Saturday, December 11, 2004

Bring Back The Rod

‘Another Stream’ is a fortnightly opinion column in ‘The Jewish Tribune’, the UK’s indigenous chareidi newspaper. (Sorry no website. Now or ever.)

The author a well-known communal know-it –all, tackles a range of important issues such as the playing of the wrong type of music at chasunnes (weddings), the plummeting levels of derceh eretz youngsters have for their elders (so unlike when he was young), the scarcity of shadchonim (matchmakers) resulting in too many young women left on the shelf, and other such topics. You get the gist.

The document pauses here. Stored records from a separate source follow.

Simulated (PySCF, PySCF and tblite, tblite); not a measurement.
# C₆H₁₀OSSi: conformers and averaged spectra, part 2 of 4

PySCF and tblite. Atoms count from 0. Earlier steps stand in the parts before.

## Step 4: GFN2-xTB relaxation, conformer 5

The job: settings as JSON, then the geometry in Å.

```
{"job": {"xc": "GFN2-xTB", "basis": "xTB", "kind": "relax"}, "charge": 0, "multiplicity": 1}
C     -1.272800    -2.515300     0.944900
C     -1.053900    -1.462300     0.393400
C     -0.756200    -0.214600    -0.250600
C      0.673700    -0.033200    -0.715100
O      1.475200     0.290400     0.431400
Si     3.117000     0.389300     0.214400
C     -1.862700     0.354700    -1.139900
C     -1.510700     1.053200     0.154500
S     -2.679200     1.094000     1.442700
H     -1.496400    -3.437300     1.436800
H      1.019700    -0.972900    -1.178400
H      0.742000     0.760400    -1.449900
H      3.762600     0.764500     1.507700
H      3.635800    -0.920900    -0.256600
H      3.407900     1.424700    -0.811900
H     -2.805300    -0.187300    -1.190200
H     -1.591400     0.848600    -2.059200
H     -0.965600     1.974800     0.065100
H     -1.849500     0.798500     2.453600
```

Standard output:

This weeks subject was corporal punishment, which he enthusiastically supports. Scripture, Gemorrah (Talmud) and the Rambam (Maimonodies) are all on his side he assures us as and all back it as a pedagogic tool. He is currently enthused by the topic as he has found an ally in the Christian Fellowship School.

Well well.

I am an alumnus of chareidi school/cheider system. And take it from me it was violent. The bruises have healed long ago but as an adult I still suffer the side effects of being hit at school. The reason why I have confidence taking my children to school each morning is because I know that hitting is now illegal and looked upon seriously by the courts. Even chareidi staff fear the enraged parent rushing off and informing the authorities. They are conscious that parents faced with protecting their children might well overcome the prevailing fear of being branded malshinim (informers).

No! Banning corporal punishment was a great step forward. What upset me was that the chareidi community could not have seen reason to unilaterally remove it from its schools. I am gutted that some are agitating to have it reinstated. Schools today are far friendlier places – and it shows. I suspect even King Solomon, who famously suggested that ‘ He Hates His Son He Who Withholds The Rod’ (Proverbs 13:24 ) would readily approve.


Blogger Tamara said...

Welcome to the blogosphere. As someone who briefly attended a school where corporal punishment was allowed, I can attest to the horrible climate created in the classroom when a teacher is permitted to abuse children (and it is a form of abuse, nothing less). Thank G-d things have changed in that respect.

7:37 AM  
Blogger yoinoson schreiber said...

This comment has been removed by a blog administrator.

8:10 AM  
Blogger yoinoson schreiber said...

Tamara. Thanks for commenting. I appreciate it.

You say:

'Thank G-d things have changed in that respect'

I would have had G-d to thank had those who run these schools found a Torah related reason to ban it. In the event they can't continue because they are afraid of the law - and as I say in my post seem quite happy to reinstate it if the law changed.

Unfortunately it is not G-d and his Torah that I have to thank but a secular government.

8:27 AM  
Blogger fluffykneidle said...

Don't we all know about it. I'm assuming I'm alot younger than the rest of you, so this is not going back a very long time. Seeing as I never had much zitzfleish, I often got frassked and/or hit with a wooden ruler (surprise the teacher, usually a fresh out of nappies sem girl, by catching the ruler between you palms.) Were they wrong? right? It hurt, and I definately lost the little respect I didn't have for the staff in the first place, but I also can't think of a punishment that WOULD have made me behave. I'm not ch''v endorsing corperal punishment, a family member of mine was badly hurt due to his 'rebbe's' bamboo stick (stamford hill strikes again [mind the pun]), but can you think of what make a lively child who is bored and fustrated from lack of stimulation that would have any effect? A private tutor would have been the obvious answer but in my case, as in many others, was financially prohibitive.

10:28 AM  
Blogger DovBear said...

Such things never occured in modern schools.

5:09 PM  
Blogger mnuez said...

Hey, I can't promise you anything about King Solomon but ya might wanna have an /honest/ look what the mishna has to say about someone who accidentally killed his kid when hitting him. No Golus.

Now, for a tap on the shoulder, there's no hava amina for golus - we're talking about the kind of beating that could, if one isn't careful, result in death, - manslaughter.

And why no galus? Heh, heh. Black on white, because it's a mitzvah.

And while you're at it, have a look at the michtav me'eliyahu on the issue at the back of chelek gimel (don't expect to see it in Strive For Truth ("Truth!") any time soon). In writing on the issue, the Rav of all modern mussarniks writes about the necessity of providing your child (through beating) a "lev nishbar v'nidkeh". And he also lets us know that it might be a good idea to make up some libel against a good kid so that you have an excuse to hit him too.

I don't know what your mythical Solomon would say, but I gota mishna for you to look at.